Abstract
TiO2 nanocrystals with controllable crystal phases, shapes, and sizes are synthesized by solvothermal method. The effects of solvents, doping ions on the formation and growth of TiO2 nanocrystals during solvothermal processes are discussed. The adsorbed small organic molecule can be removed easily by vacuum treatment at 40 °C. The synergetic effect between solvent and doping ions on crystal phase and morphology is also discussed.
1 Introduction
TiO2 nanocrystals with wide bandgap are considered to be the most potential photocatalysts. There are three TiO2 crystal phases, i.e., rutile, anatase, and brookite in nature. Rutile is the thermodynamically stable form, whereas anatase and brookite are metastable. The photocatalytic properties of TiO2 not only depend on crystal phase, crystallinity, but also on shape and size, etc. [1]. It is meaningful to find efficient synthetic methods for TiO2 nanocrystals of controllable structures, and understand the structure–photocatalytic activity relationship.
Various synthetic methods have been developed to fabricate TiO2 nanocrystals, such as sol–gel method [2], solvothermal (hydrothermal when water is used as solvent) method [3], and reverse micelle methods [4]. Among these methods, the solvothermal method normally has better controllability on size, shape, and crystallinity of the TiO2 nanocrystal [5–7].

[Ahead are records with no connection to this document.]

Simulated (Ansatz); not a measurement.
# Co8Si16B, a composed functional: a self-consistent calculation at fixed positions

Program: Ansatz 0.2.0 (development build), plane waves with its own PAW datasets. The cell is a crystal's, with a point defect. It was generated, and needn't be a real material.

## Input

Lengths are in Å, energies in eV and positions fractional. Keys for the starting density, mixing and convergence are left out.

As illustrated in Fig. 3.1, the solvothermal processes are usually carried out in an autoclave lined with Teflon. Thus, crystal synthesis or crystal growth are carried out under high temperature and high pressure water conditions from substances which are insoluble in ordinary temperature and pressure (<100 °C, <1 atm). Usually, metal oxide nanocrystals with high crystallinity and dispersity could be obtained by solvothermal method at relative low temperature (<250 °C), because of avoidance of high-temperature calcination.
Based on our previous work on controllable preparation of TiO2 nanocrystal [8–14], we summarize the solvothermal route using peroxotitanate solution to get TiO2 nanocrystals with controllable shape, size, and crystal phase and high dispersity.
2 Controllable Preparation and Photocatalytic Properties of TiO2 Nanocrystals
The formation process of metal oxide nanocrystals in liquid phase can be divided into nucleation and crystal growth stages. Usually, there is no obvious boundary between the two stages [15]. During the solvothermal reaction process, the environment and reaction conditions will affect nucleation and crystal growth process. So it is flexible to adjust nanocrystal size, shape, and crystal phase by changing the factors illustrated in Fig. 3.1. Here, we focus on the effects of solvent and doping ions.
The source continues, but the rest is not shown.